Monday, May 30, 2011

Now you're thinking with instances!

There's a term that I tend to use when describing mechanics in Dungeons and Dragons, and near as I'm aware, it's not used anywhere in the game rules. That word is "instance."

Damage comes in many forms, but a lot of these aren't even officially reconized. You have the "Base damage" that a power deals, ala the [W] damage and dX damage of weapon and implement powers, respectively. You have the ability damage many powers give. You have "Extra damage," which comes from a number of sources.

The significance of a damage instance is that, whenever you gain a bonus to damage, or a bonus to damage rolls, theoretically, it would apply once per damage instance-rather than once per "attack." The significance here is that you'll often have situations like Draconic Arrogance, where pushing or knocking an enemy prone deals damage-not in addition to existing damage (Extra damage), but rather, in and of itself. Any Extra Damage that applies to damage instances (rather than attacks) would apply to Draconic Arrogance's damage.

In short, a Runepriest is a monk's best friend. Pelor's Sun Blessing can be really useful for a Radiant Fist. And don't get me started on the Morninglord paragon path.

But what is most interesting is that sometimes, extra damage occurs when you least expect it, and other times, what you would expect to be extra damage isn't. For instance: Hellish Rebuke appears at first glance to deal damage that is then effectively doubled (sans Warlock's Curse) if you're damaged. But this isn't correct. Hellish Rebuke deals extra damage if you're damaged, meaning it doesn't create a seperate damage instance. But what's utterly freakish is that this non-seperate damage instance occurs at a different time than the power initially deals damage-so a creature effectively retroactively takes more damage, which can create the rather confusing paradox where a creature attacks the warlock, thus meaning that it had effectively suffered more damage than originally anticipated, and drops dead because of it! In practice, the Extra Damage nature of Hellish Rebuke just means that it doesn't benefit from Implement Focus or other bonuses to damage rolls-no matter what, the only damage the target will suffer above and beyond the original damage of the attack will be 1d6+Constitution modifier (or 2d6+Constitution modifier if you're epic).

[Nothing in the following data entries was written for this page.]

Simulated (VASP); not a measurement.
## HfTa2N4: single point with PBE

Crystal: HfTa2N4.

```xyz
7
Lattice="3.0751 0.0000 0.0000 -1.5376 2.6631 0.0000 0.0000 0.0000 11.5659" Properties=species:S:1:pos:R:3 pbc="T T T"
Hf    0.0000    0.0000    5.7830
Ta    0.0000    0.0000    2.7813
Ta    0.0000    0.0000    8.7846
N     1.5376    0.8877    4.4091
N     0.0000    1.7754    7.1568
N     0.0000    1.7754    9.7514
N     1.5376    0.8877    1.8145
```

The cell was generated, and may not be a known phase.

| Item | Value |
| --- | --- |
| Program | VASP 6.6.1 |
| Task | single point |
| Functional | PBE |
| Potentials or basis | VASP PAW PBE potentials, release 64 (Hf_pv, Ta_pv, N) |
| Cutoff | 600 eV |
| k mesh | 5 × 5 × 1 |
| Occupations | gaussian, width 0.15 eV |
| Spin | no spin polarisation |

For the flip side, sometimes you expect damage to be extra damage but it isn't. For instance, a Firestorm Arrow deals 1d6 fire damage per enhancement bonus to the target-which you would expect to be extra damage. But since it also deals fire damage to adjacent enemies, in reality, it's actually a separate damage instance. If you're using a fire damage attack with firestorm arrows, the target's resistance (or vulnerability!) to fire is going to apply not once, but twice! Likewise, a Lightning Weapon's daily item power deals lightning damage to the targets-not extra damage.

Perhaps the most bizarre example I've found is the Tempest Whetstone-dealing extra damage to a target that wasn't damaged in the first place. Theoretically, this would mean that vulnerability and resistance don't trigger-or maybe that the original target's resistance and vulnerability trigger for them! But that's absurd; a more reasonable assumption would be "This doesn't trigger bonuses to damage" (such as Headsman's Chop).